While we’ve written an article on how to learn languages with music and even covered the best websites for doing so, today I’d like to elaborate on how to use various English music genres to your advantage. Since there’s a plethora of English music out there, it can be hard finding the best artists and genres for actually learning the language. Even worse, it can be hard to find music you enjoy. And that’s where we come in — with this article on how to effectively learn English with music.

how to learn english with music iphone with headphones

If you’d rather get your listening skills working right away, you can check this article out on our MosaLingua Language Lab podcast:

Listen to “#6 – How To Learn English With Music” on Spreaker.


Great Artists and Genres to Learn English with Music

Here’s some English music we’ve found to be effective. We also explain how to use each artist and genre to improve the skills you need to target.

Genre: Rock


If you want to learn English with music, rock music and its many iterations are going to be crucial. For starters, most rock musicians sing in pretty standard dialects. I myself can never tell when a singer is British or American, and I’m a native speaker! So a basic form of the language is going to be huge, and the lyrics are an integral aspect of the genre. But in the end, classic rock is your best bet. Artists like Pink Floyd, Jimi Hendrix and Bob Dylan have clearly understandable lyrics with great context and very (very) unique vocabulary.

Personally, I think Jimi Hendrix is wonderful for beginners. He intersperses lyrics in between some of the best guitar music of all time, and he keeps it short and sweet. Plus, you can count on learning tons of new words and phrases in each song. Bob Dylan is better suited for advanced speakers, due to the complexity of his lyrics. However, he’s a bit more understandable, so it really comes down to your own opinion. But that’s why rock music is so perfect for learning English with music.

Best Albums: Jimi Hendrix: Are You Experienced?Bob Dylan: The Freewheelin’ Bob Dylan

Genre: Pop/Electronic

electronic music stage with fireworks and smoke puffs large crowd

A great avenue of finding pop music for learning English is checking out the Billboard Top 100 of each month. This way, you can find songs English speakers from all over the world relate to and find entertaining. Pop music is constantly changing, and new artists enter the scene every day. So by checking what’s on the top of the Billboard charts and looking for compilation albums, you can find new artists that you find helpful.

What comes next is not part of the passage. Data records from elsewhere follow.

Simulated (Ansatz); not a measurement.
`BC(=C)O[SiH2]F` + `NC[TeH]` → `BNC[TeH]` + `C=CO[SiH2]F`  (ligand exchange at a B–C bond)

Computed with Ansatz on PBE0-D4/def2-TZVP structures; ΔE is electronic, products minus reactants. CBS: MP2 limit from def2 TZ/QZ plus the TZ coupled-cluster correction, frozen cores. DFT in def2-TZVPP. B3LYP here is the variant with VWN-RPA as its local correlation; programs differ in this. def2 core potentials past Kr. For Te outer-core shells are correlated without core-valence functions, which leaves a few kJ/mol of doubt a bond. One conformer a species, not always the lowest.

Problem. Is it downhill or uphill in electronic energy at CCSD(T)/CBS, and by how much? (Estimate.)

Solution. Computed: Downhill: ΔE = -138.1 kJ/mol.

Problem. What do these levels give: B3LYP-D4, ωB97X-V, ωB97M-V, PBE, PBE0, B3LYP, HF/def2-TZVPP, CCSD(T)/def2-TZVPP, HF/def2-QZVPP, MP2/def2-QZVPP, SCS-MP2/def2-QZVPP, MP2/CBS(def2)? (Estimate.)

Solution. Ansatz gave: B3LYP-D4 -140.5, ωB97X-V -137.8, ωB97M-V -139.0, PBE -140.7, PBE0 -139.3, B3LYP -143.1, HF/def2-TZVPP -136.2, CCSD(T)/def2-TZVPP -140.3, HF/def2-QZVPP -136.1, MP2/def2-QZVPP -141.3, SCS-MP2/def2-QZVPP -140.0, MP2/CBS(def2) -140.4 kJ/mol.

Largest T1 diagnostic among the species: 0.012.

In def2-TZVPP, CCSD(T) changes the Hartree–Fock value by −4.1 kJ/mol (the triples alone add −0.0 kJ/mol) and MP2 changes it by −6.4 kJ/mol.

For those who are into electronic and pop, Churches (aka CHVRCHES) is great for learning English. Their singer’s voice is very crisp and pronounced. And most importantly, she tends to always sing with the same voice, which is highly beneficial. You’ll be able to quickly learn how she, a Scot, pronounces each word. This group is great for beginners looking to take their English skills up a notch, while advanced speakers can use their music for a bit of encouragement, since the lyrics aren’t all that hard to understand.

Best Album: Churches: Bones of What You Believe

Genre: Country

how to learn English with music guitar learning against tree trunk
Image by Gavin Whitner

If you’re studying abroad in the American South or have an interest in that dialect, modern country music is perfect for you. The everyday lyrics, slow speech and complete context of its songs are undeniably useful if you want to learn English with music. A perfect example of this is “Drunk on a Plane” by Dierks Bentley. Sure, it’s pretty funny, but it’s also slow enough to understand and you get a full story. What more could you need to learn a language?

Another great artist is Aaron Lewis, thanks to his understandable speech and brilliant songwriting. His music tends to be about everyday life (as with most country music). And his singing is quite slow, with just a hint of the Southern accent. He’s also a marvelous songwriter who offers a ton of context in his songs. Take “Massachusetts” and “Country Boy” for instance – slow, easy to understand and engrossing.

Best Albums: Aaron Lewis: Town Line | Dierks Bentley: Riser

Genre: Hip-hop/Rap

rapper with microphone

Hip-hop has a strong tradition of poetical lyrics, and this shines in older hip-hop. Much like rock, there’s a lot of variety in hip-hop, making it another versatile genre to learn English with music. However, the one downfall of hip-hop is that it’s honestly best for advanced learners.

If you’re looking to expand not just your vocabulary, but also your understanding of English’s inner workings, hip-hop is a good choice. Artists like Tupac and Eminem are masterminds of the English language, and you can certainly benefit from some of their highly-acclaimed songwriting. It can be a bit abrasive at times, but the naturalness and context of these artists’ lyrics are valuable for language learning. Tupac is best for his linguistic capabilities, while Eminem is a great way to practice faster speech.

Best Albums: Tupac: Greatest Hits | Eminem: Recovery


Bonus Video: How to Learn English with Music

Choosing music to learn with is only the first step! Check out Abbe’s video about how to turn a passion for music into a language learning tool. Watch it on YouTube or right here. The video is in English, but there are subtitles in several languages if you need them. You can also slow the video down in the settings (gear icon at the bottom of the video).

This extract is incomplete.